Tales from the O-NO Ranch
Gentle readers, I learned a new word or “term” as you may this last weekend. Yep, it’s “posers.” I went to see the movie “Wild Hogs” and the movie, if you haven’t seen it, is about four urbanite male dwellers that have Harleys (motorcycles) and get together once a week to ride for charities, for fun or whatever. They decide that the everyday stresses of life have consumed them and they decide to take time away from work and families and take a cross-country trip to the West Coast on their bikes. They decide to throw caution to the wind, not wear their helmets, get new tattoos if necessary and just go “hog wild.” Their main desire is to be like the “one percenters,” or the so-called “outlaw bikers” that go where they please and do as they please and to heck with everybody else. When they run into their heros, the one percenters, they are not well received. Nope … they are called “posers.”
A poser is someone who is trying his or her dead-level best to be something or someone that they can never be in real life. A “poser” is desperate to leave their real idenity behind and pose as someone else ” someone that they really look up to.
By the way, I encourage you to see this movie. I have never “laffed” so hard and so long that I can remember. I ride a bike. I don’t want to be seen as a “poser.” My bike is not a Harley and I wear a helmet when I ride and I also “leather up” unless it’s really hot outside. “Bubba,” my bike is not a “girlie man’s” bike, even if it does have a windshield. It also has a 6-cylinder Honda Civic automobile engine in it and the speedometer registers 145 mph. It’s not a bike for the faint of heart, but still, I’m just a cowboy that enjoys riding iron horses as well as ole Howdy, my cow pony.
Now I’m reminded that we country folks who enjoy rain on the roof and biscuits in the oven have “posers” also, don’t we? Sure we do. We have those folks this way or that way down the road that are posing as “country folks.” I call them the curb-and-gutter set. You know, the ones that need the road paved and a sidewalk to the front door, and while they may have rain on the roof they are settling down to “tofu” for their meal.
Now, I did not say that these are not good folks! I said they are posing as real country folks that think as we do about country living. But what they may seem to be is not always so.

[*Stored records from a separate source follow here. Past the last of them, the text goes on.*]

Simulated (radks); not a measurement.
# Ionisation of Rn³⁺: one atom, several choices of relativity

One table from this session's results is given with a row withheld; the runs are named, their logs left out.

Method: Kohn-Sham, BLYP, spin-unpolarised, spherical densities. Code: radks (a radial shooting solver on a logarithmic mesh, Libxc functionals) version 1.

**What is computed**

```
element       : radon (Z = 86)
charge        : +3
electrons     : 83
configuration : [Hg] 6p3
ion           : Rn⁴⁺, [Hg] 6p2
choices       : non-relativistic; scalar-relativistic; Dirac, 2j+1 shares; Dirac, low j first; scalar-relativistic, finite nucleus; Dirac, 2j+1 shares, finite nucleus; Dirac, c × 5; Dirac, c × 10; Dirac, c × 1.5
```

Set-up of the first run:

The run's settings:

As an example, I’m ridin’ ole Bubba to town the other day to get the mail. I’m crusin’ down a county road at about 60. I’m well aware that usually just up ahead there may be some ewes and lambs grazin’ along the road. I’m also aware that there is a, I think, a young woman in a big dually truck bearing down on me at about 75 mph. I begin to slow down to about 45 as I approach the ewes and lambs on the opposite side of the road and of course, this dim wit behind me flies past me like her butt was on fire. I know in my heart of hearts that if one of the lambs that was jumpin’ and playin’ along the road had jumped out in the road, this gal probably would have just swerved and rum smack over me. A real country person respects loose livestock on the roadside and they also respect old guys on motorcycles or horses or anything else.
Here’s another example, my daughter Sunni and I were out ridin’ the ponies the other day and we’re ridin’ down a paved county road in the ditch. Here comes two big semi trucks and both of the drivers moved to the other side of the road and slowed down to give us the benefit of the doubt. These guys or gals were “pure country” as far as I was concerned as they went out of their way to ensure our safety.
I suppose the world is full of “posers” if you really stop and think about it. I don’t want to be a “poser;” I just want to be the real deal, whatever that may be, don’t you?
Stay tuned and check yer cinch on occasion and I’ll c. ya.
P.S. A feller called me a “writer” the other day. Is that for real or am I JUST POSIN’?